I tweeted earlier tonight “The further I get in my PhD program, the riskier it feels to publish a blog post.”
This is entirely true. When I was writing for class, I not only had readily provided topics to blog about, but I had a deadline and the illusion of a limited audience. Before September 2011, blog posts were a way of chewing on thoughts that didn’t fit within the scope of my job as Research Database and Records Manager. These days, however, I have so many other things taking up my time: I now work full time at RRCHNM, I’m writing my dissertation prospectus while also trying to do some secondary research, I plan to do my comprehensive oral exams in April, and I also have a life beyond work and school.
I can come up with ideas for posts, but I have trouble making the time to smooth out the ideas from a few rough sentences into something that feels safe to put out into the world. It is, as a I tweeted, an odd combination of being aware of how wide an audience my posts might now have and the impostor syndrome which is apparently all too common in graduate school. And apparently I’m not alone in my anxiety: thus far, that tweet has 12 favorites and 2 retweets, along with a whole host of responses.
The responses were more than just “me too.” There was sympathy, empathy, examinations of why we all feel such stumbling blocks about blogging. They have kept coming as a I started to write this post, which is part of why I’m still writing it.
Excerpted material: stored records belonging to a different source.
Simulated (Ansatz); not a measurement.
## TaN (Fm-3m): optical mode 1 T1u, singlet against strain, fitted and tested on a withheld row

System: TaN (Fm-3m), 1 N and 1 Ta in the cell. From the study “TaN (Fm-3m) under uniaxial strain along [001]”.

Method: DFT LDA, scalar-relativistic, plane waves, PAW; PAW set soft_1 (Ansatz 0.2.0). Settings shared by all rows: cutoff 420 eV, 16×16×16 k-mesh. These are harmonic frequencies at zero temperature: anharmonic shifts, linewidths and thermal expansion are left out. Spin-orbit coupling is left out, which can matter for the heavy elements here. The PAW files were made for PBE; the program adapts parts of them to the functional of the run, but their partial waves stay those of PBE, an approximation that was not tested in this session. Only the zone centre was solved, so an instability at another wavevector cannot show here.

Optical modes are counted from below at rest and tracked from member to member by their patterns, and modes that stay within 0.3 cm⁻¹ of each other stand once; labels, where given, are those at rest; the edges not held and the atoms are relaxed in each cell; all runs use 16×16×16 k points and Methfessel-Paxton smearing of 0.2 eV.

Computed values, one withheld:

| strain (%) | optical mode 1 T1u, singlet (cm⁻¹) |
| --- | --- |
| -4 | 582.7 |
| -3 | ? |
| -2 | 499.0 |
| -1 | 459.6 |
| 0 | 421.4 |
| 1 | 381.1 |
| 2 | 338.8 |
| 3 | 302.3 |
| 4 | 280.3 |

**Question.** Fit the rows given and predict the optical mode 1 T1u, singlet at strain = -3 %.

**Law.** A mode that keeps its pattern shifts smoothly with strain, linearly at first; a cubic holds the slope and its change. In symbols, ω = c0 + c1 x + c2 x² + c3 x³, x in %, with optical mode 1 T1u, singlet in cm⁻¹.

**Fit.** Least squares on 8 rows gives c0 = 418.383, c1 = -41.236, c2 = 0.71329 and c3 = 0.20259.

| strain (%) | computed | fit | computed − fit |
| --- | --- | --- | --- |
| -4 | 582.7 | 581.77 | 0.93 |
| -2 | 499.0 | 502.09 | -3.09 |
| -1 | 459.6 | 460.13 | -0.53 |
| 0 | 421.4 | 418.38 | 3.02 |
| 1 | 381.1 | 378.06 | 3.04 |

I was going to try and sit down to write about this past weekend, when I went to the Southern in the person of Megan Brett, Graduate Student Representative of the Southern Association for Women Historians. How I attended a panel titled “Mentoring Women” and listened to professors talk about trying to help young women find their place in the academy, realizing as I listened that I’ve never doubted that place. My mother was a professor, my advisers at the BA, MSc, and PhD level are all women, and there has always been a host of intelligent, witty women in my life who have encouraged me, even by their mere presence. I have, in that regard, been very lucky.
And as I tweeted, I am lucky to have a supportive community (of persons of all gender identities) online and in person who reach out when I doubt myself, to say “I’ve been there” and “You can do it.” Knowing those people are out there makes a huge difference. The communities we have are a huge resource in doing what we love, whether that’s getting a PhD, being a historian, teaching, or running a shop.